Can an employer require its employees to be clean shaven if workers wear facial hair for religious reasons? The situation gets even more complicated when workplace safety is involved.
A federal court has ruled the District of Columbia can’t force its firefighters to be clean shaven.
The court ruled firefighters who wear beards for religious reasons are exempt from the District’s no-beards policy under the Religious Freedom Restoration Act.
The court said the District failed to prove its argument that beards stand in the way of good respirator fits. Firefighters use respirators to breathe when fires create a lack of oxygen.
The issue surrounds the firefighters’ use of self-contained breathing apparatuses (SCBAs).
There are two types: Those with positive pressure have been shown to protect against any leakage that might be caused by facial hair.
However, questions remain about leakage with negative-pressure SCBAs.
The court ruled the District didn’t show why firefighters with beards could not be redeployed elsewhere when negative-pressure respirators were required.

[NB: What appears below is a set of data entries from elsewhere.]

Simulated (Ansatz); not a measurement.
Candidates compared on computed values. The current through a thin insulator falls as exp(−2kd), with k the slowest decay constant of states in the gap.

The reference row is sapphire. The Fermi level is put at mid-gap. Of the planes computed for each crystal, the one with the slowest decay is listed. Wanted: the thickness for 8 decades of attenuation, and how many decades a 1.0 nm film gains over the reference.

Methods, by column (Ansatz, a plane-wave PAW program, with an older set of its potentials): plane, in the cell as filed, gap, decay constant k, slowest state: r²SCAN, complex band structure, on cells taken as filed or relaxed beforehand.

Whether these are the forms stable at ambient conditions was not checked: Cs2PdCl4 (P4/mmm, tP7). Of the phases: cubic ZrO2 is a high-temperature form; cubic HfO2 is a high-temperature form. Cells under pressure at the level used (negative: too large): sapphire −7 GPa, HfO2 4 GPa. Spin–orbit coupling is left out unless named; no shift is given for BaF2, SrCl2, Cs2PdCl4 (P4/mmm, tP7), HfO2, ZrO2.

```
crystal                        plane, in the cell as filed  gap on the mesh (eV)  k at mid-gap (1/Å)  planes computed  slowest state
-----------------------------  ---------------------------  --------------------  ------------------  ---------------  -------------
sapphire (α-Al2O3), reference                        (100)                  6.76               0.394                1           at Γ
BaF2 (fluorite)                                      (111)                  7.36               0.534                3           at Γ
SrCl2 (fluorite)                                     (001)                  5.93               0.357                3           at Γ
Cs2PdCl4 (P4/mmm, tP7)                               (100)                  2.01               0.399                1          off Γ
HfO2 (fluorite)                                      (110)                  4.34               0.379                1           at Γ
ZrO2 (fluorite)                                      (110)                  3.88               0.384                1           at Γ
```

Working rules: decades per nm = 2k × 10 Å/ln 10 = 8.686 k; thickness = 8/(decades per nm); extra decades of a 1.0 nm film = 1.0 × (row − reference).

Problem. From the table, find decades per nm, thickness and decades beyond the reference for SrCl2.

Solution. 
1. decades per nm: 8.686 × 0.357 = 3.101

As it stands now, the ruling is the opposite of what’s required by OSHA: “The [respirator fit] test shall not be conducted if there is any hair growth between the skin and the facepiece sealing surface, such as stubble beard growth, beard, mustache or sideburns which cross the respirator sealing surface.”
However, OSHA regulations don’t cover public employees.
Cite: Potter v. District of Columbia, U.S. Court of Appeals, DC Circuit, No. 07-7163, 3/6/09.